August 24, 2014
I don’t know how many of you read a report in last week’s Times of India, where the residents of Pin valley, which borders China, have threatened to seek China’s help if the state government in Himachal does not wake up to their plight.
For a nation that stands up and screams and shouts even when a Chinese bee were to flutter across, often without any impact, I was surprised by the lukewarm response to this development. But think, and you would realize that the reason why the residents of the valley reacted thus is hidden in our reaction itself — irrespective of who is in control, we take our own for granted. And if they are out of sight, they are out of mind too. That is what the residents of these remote parts of the country are. They don’t even signify a decent vote bank to enthuse our rulers.
And if I read into the discussions I often have with friends all across this nation’s north and northeast, who are not too far from the China border, this may not be the last. For, the way the governments, both the Centre and the state, treat our countrymen at the borders is, well, shocking. Be it development, both infrastructure or their personal, avenues for growth, connectivity, and anything else. In fact, if the rest of the country is poor in infrastructure after the so-called development over the years, even that has given these areas a miss.
In contrast, the Chinese have road, air, even train connectivity, including a pressurized train that connects mainland China to the Tibetan plateau. And this is expanding at an amazing pace. I remember the kind of infrastructure being readied over a decade ago when I travelled from Lhasa to Mansarovar. Lhasa and Lhatse, as cities, looked more modern than anything that qualifies as modern in India, at least in terms of roads and glass and steel.
And what about us? Sixty-eight years after independence, we are still huffing and puffing our way from Jammu to Srinagar. Let’s be honest, the only major new line we have built since independence is the Konkan Railway, while the rest of it has been doubling of tracks with virtually no improvement in quality anywhere. In fact, the toughest part, the hill railways to Shimla and Darjeeling and Ooty, were all built by the British and we should be grateful to them for that.
Back to the threat of the villagers from the Pin valley. These are among the most amazing parts of India. Sometimes stark, sometimes breathtakingly green, but awesome in every which way you look at it.
But it is one thing to visit these places as a tourist, or as a trekker or adventurer, as I have often done, and completely different when you have to live there. One has to see the conditions in which they live to understand what they go through. You would marvel how, but they do. They are generally uncomplaining, mostly because they are simple people, but also for they know no one would listen to them.
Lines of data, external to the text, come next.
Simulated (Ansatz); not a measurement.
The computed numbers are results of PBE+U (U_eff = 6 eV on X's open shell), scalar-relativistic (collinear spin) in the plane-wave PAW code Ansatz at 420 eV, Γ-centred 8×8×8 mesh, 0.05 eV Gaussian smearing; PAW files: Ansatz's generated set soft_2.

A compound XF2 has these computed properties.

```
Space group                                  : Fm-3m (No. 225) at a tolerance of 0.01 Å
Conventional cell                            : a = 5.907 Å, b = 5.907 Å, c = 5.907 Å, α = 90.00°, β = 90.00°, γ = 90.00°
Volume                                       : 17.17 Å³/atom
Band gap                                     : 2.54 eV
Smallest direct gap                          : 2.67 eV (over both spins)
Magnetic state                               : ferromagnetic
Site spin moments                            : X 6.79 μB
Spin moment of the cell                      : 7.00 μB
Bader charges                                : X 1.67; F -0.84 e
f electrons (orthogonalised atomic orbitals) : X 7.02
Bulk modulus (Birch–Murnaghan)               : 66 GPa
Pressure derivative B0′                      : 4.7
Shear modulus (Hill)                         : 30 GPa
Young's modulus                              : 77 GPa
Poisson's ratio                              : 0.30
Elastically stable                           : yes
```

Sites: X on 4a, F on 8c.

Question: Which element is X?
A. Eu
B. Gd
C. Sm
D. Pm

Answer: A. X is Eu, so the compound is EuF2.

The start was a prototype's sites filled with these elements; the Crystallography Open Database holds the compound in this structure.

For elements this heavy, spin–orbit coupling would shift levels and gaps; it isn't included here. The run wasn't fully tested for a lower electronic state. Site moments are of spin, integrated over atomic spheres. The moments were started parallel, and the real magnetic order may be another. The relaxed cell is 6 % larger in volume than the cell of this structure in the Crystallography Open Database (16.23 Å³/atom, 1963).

But the times they are a-changin. They are more aware of the money that the government is “supposedly” spending on development in their area, with zero results, and they also have a fair idea of what changes are taking place on the other side of the border. In a way you can say, at least in terms of information flow, there is an improvement, and that also means the politicians, and administrators who work under their political masters, need to change. They must know what works and what doesn’t and that in an area where our northern neighbours waste no opportunity to needle us, it would help if this realization dawns NOW.
Else, the way we treat our countrymen in these remote areas, the way our corrupt babus and politicians pocket even the paltry sums that are earmarked for development there, it would hardly be a surprise if the beleaguered residents plead with the Chinese to improve their standard and quality of life.
For the Chinese, the geopolitical game is more significant than the money making politicians and bureaucrats here would ever understand. We better take corrective steps now before what happened in Pin Valley grows.